The Australian

Mega rich are digging deep to make their mark with mansions

With 24 toilets, a two-lane bowling alley, three internal lifts, a 28-car garage and a 20m tunnel leading from the waterfront, a $30 million mansion under construction for a family of five in Sydney is defying an increasingly bearish economic outlook.
In Melbourne, soft-drink scion Harry Stamoulis is set to demolish a Baillieu family home on one of Australia’s wealthiest streets to build a 4088sqm house.

The developments prove one thing: Australia’s premium housing market is alive and kicking — it’s just that most of its backers are keeping as low a profile as possible as opposed to the ostentatious displays of wealth of before the global financial crisis.

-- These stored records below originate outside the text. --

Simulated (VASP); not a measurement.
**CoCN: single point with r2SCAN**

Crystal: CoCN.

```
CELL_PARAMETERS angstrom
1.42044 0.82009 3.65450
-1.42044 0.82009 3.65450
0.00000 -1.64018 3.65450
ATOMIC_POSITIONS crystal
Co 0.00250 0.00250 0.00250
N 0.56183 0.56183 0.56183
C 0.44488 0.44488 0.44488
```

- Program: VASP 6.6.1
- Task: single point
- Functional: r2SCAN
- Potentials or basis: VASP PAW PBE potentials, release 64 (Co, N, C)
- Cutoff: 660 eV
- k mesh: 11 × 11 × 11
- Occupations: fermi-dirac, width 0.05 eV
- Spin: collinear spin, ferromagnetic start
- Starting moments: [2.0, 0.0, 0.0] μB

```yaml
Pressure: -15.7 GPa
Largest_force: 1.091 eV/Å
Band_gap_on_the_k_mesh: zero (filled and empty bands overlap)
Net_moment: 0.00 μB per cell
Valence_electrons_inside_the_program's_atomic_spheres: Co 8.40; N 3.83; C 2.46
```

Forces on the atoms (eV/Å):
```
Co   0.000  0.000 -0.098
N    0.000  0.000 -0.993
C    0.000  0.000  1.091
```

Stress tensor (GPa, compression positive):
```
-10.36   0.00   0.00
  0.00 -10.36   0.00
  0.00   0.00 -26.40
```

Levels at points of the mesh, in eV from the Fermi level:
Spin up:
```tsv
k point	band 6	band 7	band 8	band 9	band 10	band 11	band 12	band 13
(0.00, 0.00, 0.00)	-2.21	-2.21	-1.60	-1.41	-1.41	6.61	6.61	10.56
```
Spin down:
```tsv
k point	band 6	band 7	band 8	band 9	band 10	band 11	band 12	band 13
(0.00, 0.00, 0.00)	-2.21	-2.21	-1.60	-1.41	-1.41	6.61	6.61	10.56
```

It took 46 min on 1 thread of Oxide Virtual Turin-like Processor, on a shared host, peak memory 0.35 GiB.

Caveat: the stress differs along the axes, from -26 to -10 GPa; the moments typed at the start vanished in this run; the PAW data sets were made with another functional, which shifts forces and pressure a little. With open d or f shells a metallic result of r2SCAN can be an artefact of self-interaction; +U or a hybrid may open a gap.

In Sydney, billionaire James Packer is quietly planning a $13m two-storey guesthouse to adjoin the $18m Vaucluse mansion he recently bought. The 24-toilet $30m mansion in Sydney’s south being built by little-known aviation entrepreneur Steve Shelley could rival Packer’s compound. His near neighbours at the Burraneer property include cricketers Ricky Ponting and Glenn McGrath. Detractors say the house is too big an investment for the Sutherland Shire. But Shelley is pressing ahead with the eight-bedroom, 16-bathroom mansion. He recently sold his aviation services company, Aero-Care, which employs 1400 staff across 17 airports, saying he had chosen southern Sydney for his dream mansion instead of Sydney’s trendier eastern suburbs. “I am a Shire boy.” There have been knockers, according to the mansion’s builder, Alan Sammut. “People have asked him (Steve) why he is spending so much money in the Shire. But he is passionate about the area.” Shelley consolidated three waterfront blocks totalling 4500sq m at a cost of more than $8 million. He estimates the ambitious four-level mansion featuring a mini-day spa, two swimming pools, a sunken teppanyaki bar and fire pit, will take two years to complete. A 20m tunnel will connect the Burraneer Bay waterfront to the house. Shelley’s latest venture is a new human resources and people management product called deputy.com.

In Melbourne, contracts have been signed for Krongold Constructions to build a Grecian-themed palace for Stamoulis at 39 St Georges Road, Toorak. Stamoulis paid $25m in 2010 for the site, which he bought from the Inge family. While Bruce Henderson architects are keeping the plans for the building under wraps, Krongold Constructions is renowned for building the near-impossible — including a house made entirely of zinc for the publisher of The Monthly, property developer Morry Schwartz, and his artist wife Anna in the inner-city suburb of Carlton. According to the builders, Schwartz’s house had to be rubbed down with baby oil to remove the builder’s fingerprints from the soft metal.